NYUAD moves commencement ceremony datePosted on December 6, 2013 | by Michael Domanico
NYU Abu Dhabi announced its decision to move its first class graduation three days earlier after scheduling the ceremony on an Islamic holiday.
“Quite candidly, we goofed,” said Josh Taylor, associate vice chancellor for Global Programs.
Initially scheduled for May 28, the university decided to move the ceremony to May 25.
“We simply could not take a chance that commencement would fall on the Isra and Mi’raj holiday, which clearly would have been a possibility given the Islamic calendar,” Taylor said.
Islamic holidays are based on the lunar calendar, which means that holiday dates vary from year to year. Isra and Mi’raj celebrates a two-part journey of the Prophet Muhammad to Jerusalem and then heaven that could conclude after May 27.
“In addition to ensuring that we are considerate of Muslim members of our community and their families, we want to facilitate the attendance of government representatives on this significant occasion, which would be challenging should commencement fall on a holiday,” NYUAD dean of students David Tinagero said in a Dec. 4 email.
Tinagero told students they could be reimbursed by the university if they had to alter their travel plans because of the date switch. NYUAD will also reimburse students’ guests at graduation, provided that they had already secured their travel plans before Tinagero’s he sent the email.
“I want to assure you that neither you nor your family will be responsible for any change fees associated with your flight home because of the date change of the commencement ceremony,” he said.
The move out date for graduating seniors, however, has not changed. Students will be allowed to remain on campus until May 29.
“We’re sorry for the inconvenience this change has created for our community,” Taylor said. “And we are doing everything we can to assist those individuals who have been affected.”
Several NYUAD students appreciated the university’s efforts to rectify the situation.
“NYU Abu Dhabi is handling this as well as it could be handled,” NYUAD senior Juan Felipe Beltran said. “Information was sent out quickly, including help the university could offer students who already booked tickets.”

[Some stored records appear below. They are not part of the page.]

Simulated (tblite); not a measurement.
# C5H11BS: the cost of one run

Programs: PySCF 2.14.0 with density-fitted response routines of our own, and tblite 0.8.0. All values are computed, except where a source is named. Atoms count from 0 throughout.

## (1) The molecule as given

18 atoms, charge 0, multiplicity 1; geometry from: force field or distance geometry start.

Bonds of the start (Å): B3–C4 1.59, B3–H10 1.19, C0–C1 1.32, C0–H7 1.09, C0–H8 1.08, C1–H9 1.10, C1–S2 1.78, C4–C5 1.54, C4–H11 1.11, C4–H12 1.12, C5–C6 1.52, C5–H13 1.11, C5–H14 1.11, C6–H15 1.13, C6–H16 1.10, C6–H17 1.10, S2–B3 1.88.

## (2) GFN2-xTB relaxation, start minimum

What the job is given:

Beltran, whose family is from Colombia, said the change is only a minor inconvenience. NYUAD senior Rafael Scharan, from Brazil, expressed similar understanding.
“We live in an imperfect world, and things like this happen all the time, especially in a startup project like NYU Abu Dhabi,” Scharan said. “It’s a unique situation really, and the best thing to do is to just accept it, adapt and move on.”